Fashion Studies
Parsons School of Design's MA Fashion Studies
MAFS Faculty, Hazel Clark, Joins Columbia’s Panel for Kilomet109: Women, Modernity, & Sustainable Fashion in Contemporary Vietnam
Thao experimenting with natural dyes in her studio, photo, Julie Vola via kilomet109.com
KILOMET109:
WOMEN, MODERNITY, & SUSTAINABLE FASHION IN CONTEMPORARY VIETNAM
Columbia University Weatherhead East Asian Institute
420 West 118th Street 9th Floor, New York, NY 10027
Thursday October 10, 2019 4:30 – 8:00 pm
Join Columbia University’s Weatherhead East Asian Institute for Kilomet109: Women, Modernity & Sustainable Fashion in Contemporary Vietnam held in conjunction with the 70th Anniversary celebration of the Weatherhead East Asian Institute.
A Panel discussion at 4:30 pm, moderated by John Phan, Assistant Professor, Department of East Asian Languages and Cultures, Columbia University, will include, Vũ Thảo, Founder, Kilomet109 Valerie Steele, Director and Chief Curator of the Museum of Fashion Institute of Technology, Hazel Clark, Professor of Design Studies and Fashion Studies, in the School of Art and Design History and Theory at Parsons and Dorothy Ko, Professor of History, Barnard College.
From 6:00 PM – 8:00 PM a catered trunk show will feature Vũ Thảo’s work for Kilomet109. Using organic fibers and traditional techniques of vegetable dying,Thảo works with her team of local artisans to grow, spin, weave, color and print Kilomet109 fabrics. After that the garments are hand-stitched in her studio in Hanoi. This is fashion from the ground up, and it defines a new type of ready-to-wear couture: hand-made, hand-stitched garments from a designer who works directly with local artisans on every element that goes into them. And since these practical, affordable garments are made by human artisans rather than mass-produced by machines, each is like a work of art — hand-crafted, visionary, unique.

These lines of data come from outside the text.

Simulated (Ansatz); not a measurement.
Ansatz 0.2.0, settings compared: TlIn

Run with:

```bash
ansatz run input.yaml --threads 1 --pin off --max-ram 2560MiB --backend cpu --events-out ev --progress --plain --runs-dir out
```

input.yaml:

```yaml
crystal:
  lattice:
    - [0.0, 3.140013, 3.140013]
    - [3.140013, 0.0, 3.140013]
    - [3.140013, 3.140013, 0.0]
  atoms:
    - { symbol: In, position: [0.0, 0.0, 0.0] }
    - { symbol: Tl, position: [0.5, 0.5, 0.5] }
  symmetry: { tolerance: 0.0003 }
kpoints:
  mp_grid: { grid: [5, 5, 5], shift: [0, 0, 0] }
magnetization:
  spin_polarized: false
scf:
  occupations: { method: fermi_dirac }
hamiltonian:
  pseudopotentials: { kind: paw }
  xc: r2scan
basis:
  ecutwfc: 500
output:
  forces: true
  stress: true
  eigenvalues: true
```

Valerie Steele is director and chief curator of The Museum at the Fashion Institute of Technology, where she has personally organized more than 25 exhibitions since 1997, including The Corset: Fashioning the Body, Gothic: Dark Glamour, A Queer History of Fashion, Pink: The History of a Punk, Pretty, Powerful Color, and Paris, Capital of Fashion. She is also founder and editor in chief of Fashion Theory: The Journal of Dress, Body & Culture, the first peer-reviewed, scholarly journal in Fashion Studies.
Hazel Clark holds a PhD in design history, and a first degree in Fine Arts. Her scholarship has focused on uncovering new perspectives, cultures and geographies for the study of fashion and design, in Europe, the United States, and China. Her scholarly articles and books include: The Cheongsam (Oxford UP, 2000), the co-edited Old Clothes, New Looks: Second Hand Fashion (Bloomsbury, 2005), The Fabric of Cultures: Fashion, Identity, and Globalization (Routledge, 2009), Design Studies: A Reader (Bloomsbury, 2009), the article: ‘SLOW + FASHION – an Oxymoron, or a Promise for the Future..?’, (Fashion Theory, December 2008); the co-authored Fashion and Everyday Life: Britain and America (Bloomsbury, 2017) and a co-edited anthology Fashion Curating: In the Museum and Beyond (Bloomsbury, 2017).
Dorothy Ko’s research interest is the everyday lives of women in China – along with the domestic objects they made by hand – as a significant part of country’s cultural, economic and political development. She works at the intersections of anthropology, history, and women’s studies. Ko’s 2005 book, Cinderella Sisters: A Revisionist History of Footbinding, won the Joan Kelly Memorial Prize of the American Historical Association. Recently, she has been turning her attention to the skills of women’s artisans such as embroiderers, stone carvers, and ceramic artists. She is also co-editor of Women and Confucian Cultures in Pre-modern China, Korea, and Japan. Ko’s courses include Chinese cultural history, body histories, women and culture in 17th century China, and Confucian cultures.